What should be reviewed?

Defining the roles of the BOT and HOS are the important first steps, but critical to ongoing success is the continual review of how everyone is doing. Just like writing resolutions at the beginning of the year, goals are great, but we have to follow-up on them to make sure they are successful. I recommend an annual review that measures each category based on the following:

Level I: a Common starting point

Level II: Progressive performance

Level III: Exemplary performance

The goal is to work towards a Level III outcome in each area. I’ve provided several key areas for review and have provided tools to determine your school’s performance in each one. By honestly rating your performance, you will know exactly what needs improvement and can make plans to affect this change.

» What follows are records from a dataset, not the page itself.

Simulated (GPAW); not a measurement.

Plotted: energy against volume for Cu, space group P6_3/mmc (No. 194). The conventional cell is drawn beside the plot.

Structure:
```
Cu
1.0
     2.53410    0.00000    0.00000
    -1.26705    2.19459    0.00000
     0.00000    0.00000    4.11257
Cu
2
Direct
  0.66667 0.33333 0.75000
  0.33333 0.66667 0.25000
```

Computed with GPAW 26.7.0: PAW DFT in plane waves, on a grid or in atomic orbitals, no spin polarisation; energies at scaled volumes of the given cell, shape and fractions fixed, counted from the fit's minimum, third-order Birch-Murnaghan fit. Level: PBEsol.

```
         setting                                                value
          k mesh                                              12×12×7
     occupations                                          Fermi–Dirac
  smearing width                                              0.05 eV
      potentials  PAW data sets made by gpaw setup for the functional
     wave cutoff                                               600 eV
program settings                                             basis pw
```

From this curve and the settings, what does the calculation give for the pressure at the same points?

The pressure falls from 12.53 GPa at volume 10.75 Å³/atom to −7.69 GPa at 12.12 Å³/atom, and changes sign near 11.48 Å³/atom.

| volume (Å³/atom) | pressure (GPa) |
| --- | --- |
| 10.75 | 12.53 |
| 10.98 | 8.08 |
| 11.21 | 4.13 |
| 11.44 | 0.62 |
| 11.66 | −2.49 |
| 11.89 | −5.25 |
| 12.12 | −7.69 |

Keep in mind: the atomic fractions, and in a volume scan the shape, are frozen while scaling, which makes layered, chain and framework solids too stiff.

First of all, the HOS should always have a written contract that defines the scope of his/her accountability and a performance evaluation process.

Level I: The HOS does not have a written contract.

Level II: The HOS has a written contract, but the contract is not specific about the scope of accountability and does not define a formal evaluation process.

Level III: The HOS’s contract clearly specifies the scope of his/her role and accountability relative to that of the Board Chair and Board and specifies an annual HOS evaluation process.

Rate your school on how well it writes clear annual goals for the HOS.

Level I: The Board’s expectations of the HOS are not clear.

Level II: The Board President and the HOS have informally discussed expectations, but they have not been codified in writing. Instead, much of their interaction involves fighting fires.

Level III: The school has an up-to-date and approved strategic plan. The Board president and HOS have codified specific annual goals for the HOS, consistent with that plan and have agreed upon more tactical goals. These goals form the basis for evaluating HOS performance.

There should be a process to support the HOS. How does your school compare?

Level I: There is no formal provision for HOS support.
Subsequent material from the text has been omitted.